Taking a look at OptiX 7.3 temporal denoising for Cycles

This is just a new thread to continue the discussion started in Cycles requests thread: Cycles Requests

Cycles X looks very promising
but why NLM denoiser planned to be depricated - Big question :hushed:

Rendered on GTX1070
In this test NLM looks more accurate
IMHO NLM is underestimated and do its job well
It will be sad to see future releases without it


I agree.

NLM is the best at keeping the render textures nice sharp. It is great when you have a relative clean final render and want to take out the last amount of small noise left.
OIDN smudges the textures to much for final render unless you have complex node setup in the compositor.
Optix great for preview rendering, but high quality final render it also smudges the textures.
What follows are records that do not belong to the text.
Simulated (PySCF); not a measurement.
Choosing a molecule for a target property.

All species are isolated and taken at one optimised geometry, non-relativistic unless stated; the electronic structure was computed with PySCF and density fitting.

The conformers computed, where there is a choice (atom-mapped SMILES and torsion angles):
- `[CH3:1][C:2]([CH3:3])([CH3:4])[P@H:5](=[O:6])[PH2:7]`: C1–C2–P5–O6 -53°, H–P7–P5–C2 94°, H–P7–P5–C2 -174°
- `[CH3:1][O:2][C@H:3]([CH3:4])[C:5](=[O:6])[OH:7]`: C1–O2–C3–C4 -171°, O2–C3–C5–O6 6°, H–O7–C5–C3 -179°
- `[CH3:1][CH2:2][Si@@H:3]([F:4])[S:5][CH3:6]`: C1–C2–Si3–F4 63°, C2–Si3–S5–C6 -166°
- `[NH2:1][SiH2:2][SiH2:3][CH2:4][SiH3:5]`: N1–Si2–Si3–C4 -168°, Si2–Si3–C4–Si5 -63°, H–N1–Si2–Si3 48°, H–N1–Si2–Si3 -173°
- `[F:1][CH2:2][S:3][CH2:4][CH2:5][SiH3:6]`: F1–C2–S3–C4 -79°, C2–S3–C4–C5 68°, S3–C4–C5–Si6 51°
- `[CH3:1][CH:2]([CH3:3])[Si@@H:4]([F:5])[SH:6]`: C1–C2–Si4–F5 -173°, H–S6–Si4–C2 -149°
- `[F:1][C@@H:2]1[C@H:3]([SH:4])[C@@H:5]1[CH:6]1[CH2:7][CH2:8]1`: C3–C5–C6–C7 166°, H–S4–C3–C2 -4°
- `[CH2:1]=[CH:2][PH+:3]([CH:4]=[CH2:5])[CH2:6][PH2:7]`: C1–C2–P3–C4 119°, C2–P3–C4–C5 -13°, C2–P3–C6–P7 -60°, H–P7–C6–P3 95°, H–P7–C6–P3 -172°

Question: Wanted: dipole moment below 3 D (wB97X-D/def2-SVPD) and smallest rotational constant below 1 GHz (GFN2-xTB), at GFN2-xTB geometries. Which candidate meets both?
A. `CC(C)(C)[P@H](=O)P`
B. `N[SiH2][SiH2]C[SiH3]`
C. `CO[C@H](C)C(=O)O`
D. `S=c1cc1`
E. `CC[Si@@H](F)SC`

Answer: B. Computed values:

NLM also has numerous issues that have not been resolved.

  • Large black fringes around small highlights (even with many samples)
  • Black/discolored pixels in bright, yet very thin highlights
  • Noise in high detail regions not being processed
  • Massive artifact counts in low light areas (where less samples are usually found)
  • Actual denoising being close to non-existent once you’re over 20,000 samples
  • No general edge/gradient detection, completely blurring the reflections in non-specular materials

The only issue with the latest OIDN release (that is not also an issue with NLM) is some over-blur in high frequency details. It has gotten a lot better since version 1.1 (which was the first version to be included in Blender).


I agree. I never got away from NLM for the renderings I do (high resolution, fine details). OIDN is great for rough noise in glossy materials, but is very bad when it’s about preserving details. I hope that the devs rethink their decision and keep NLM alive in some way.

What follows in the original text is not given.